# Thermodynamics - Calculate the initial temperature of the iron.

by SAFiiNA
Tags: initial, iron, temperature, thermodynamics
 P: 9 1. The problem statement, all variables and given/known data A 100g of hot iron rivets is heated to some temperature and then quickly transferred to 120g of water at 40°C in a copper calorimeter of mass 50g and specific heat capacity of 400J/(kg.°C).It is found that the final temperature of the mixture is 100°C and the water has lost20% of its mass to steam. If the iron has a heat capacity of 460 J/(kg.°C), calculate the initial temperature of the iron. (The latent heat of vapour is 2.26 m/kg) 2. Relevant equations E= M x C x ∆T and E = M x L Are these the equations I am supposed to use? 3. The attempt at a solution I don’t want an answer to this. There is lot of data in this question which is confusing me. Can anyone please break the question down for me into simpler form? Thank you 1. The problem statement, all variables and given/known data 2. Relevant equations 3. The attempt at a solution
 HW Helper P: 3,394 Heat lost by iron = heat gained by warming the water + heat used to make steam
P: 9
 Quote by Delphi51 Heat lost by iron = heat gained by warming the water + heat used to make steam
Thank you Delphi51. :) I really appreciate your help. In the question they have given mass and heat capacity of copper calorimeter. I don't know what I need that information for and what I am supposed to work out first. Confused.com
I really want to work thisout myself but I am not gettin anywhere with this.

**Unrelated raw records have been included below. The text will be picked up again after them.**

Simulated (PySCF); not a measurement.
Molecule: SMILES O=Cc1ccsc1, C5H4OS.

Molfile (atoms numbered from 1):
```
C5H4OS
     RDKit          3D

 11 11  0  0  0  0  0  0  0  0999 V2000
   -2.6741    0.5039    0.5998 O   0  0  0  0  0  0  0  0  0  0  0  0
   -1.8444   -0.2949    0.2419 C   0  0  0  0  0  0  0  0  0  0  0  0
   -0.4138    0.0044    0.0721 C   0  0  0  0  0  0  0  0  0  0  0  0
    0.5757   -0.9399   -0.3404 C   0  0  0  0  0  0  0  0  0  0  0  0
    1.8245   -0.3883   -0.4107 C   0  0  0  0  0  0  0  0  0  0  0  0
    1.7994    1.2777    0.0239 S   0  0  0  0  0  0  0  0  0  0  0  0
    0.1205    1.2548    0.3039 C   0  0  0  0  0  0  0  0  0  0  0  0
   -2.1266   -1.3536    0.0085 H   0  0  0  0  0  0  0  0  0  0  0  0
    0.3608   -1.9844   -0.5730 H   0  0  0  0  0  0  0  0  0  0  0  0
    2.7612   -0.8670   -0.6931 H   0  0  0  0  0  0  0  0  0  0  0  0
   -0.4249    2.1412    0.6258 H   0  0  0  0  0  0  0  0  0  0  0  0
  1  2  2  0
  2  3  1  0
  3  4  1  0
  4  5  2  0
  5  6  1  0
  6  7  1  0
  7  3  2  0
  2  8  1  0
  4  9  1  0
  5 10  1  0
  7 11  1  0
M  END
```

 HW Helper P: 3,394 Thermodynamics - Calculate the initial temperature of the iron. I missed that! Good catch. Heat lost by iron = heat gained by water + heat gained by calorimeter + heat used to make steam
P: 9
 Quote by Delphi51 I missed that! Good catch. Heat lost by iron = heat gained by water + heat gained by calorimeter + heat used to make steam
Thank you so much. I know how to work it out now. This is going to be the last question (hopefully)
In the question it says iron quickly tranferred to water at 40°C in a calorimeter of mass 50g....
I will be using E=MxCxΔT for heat gained by water and calorimeter and add them together. Do I use that 40°C in this equation for both of them?
Like 120x4.2x(100-40) for water and 50x400x(100-40) for the container?
 HW Helper P: 3,394 Yes, the 100-40 looks good for both. 4.2 for the heat capacity does not look right. I seem to remember 4200. Better check it.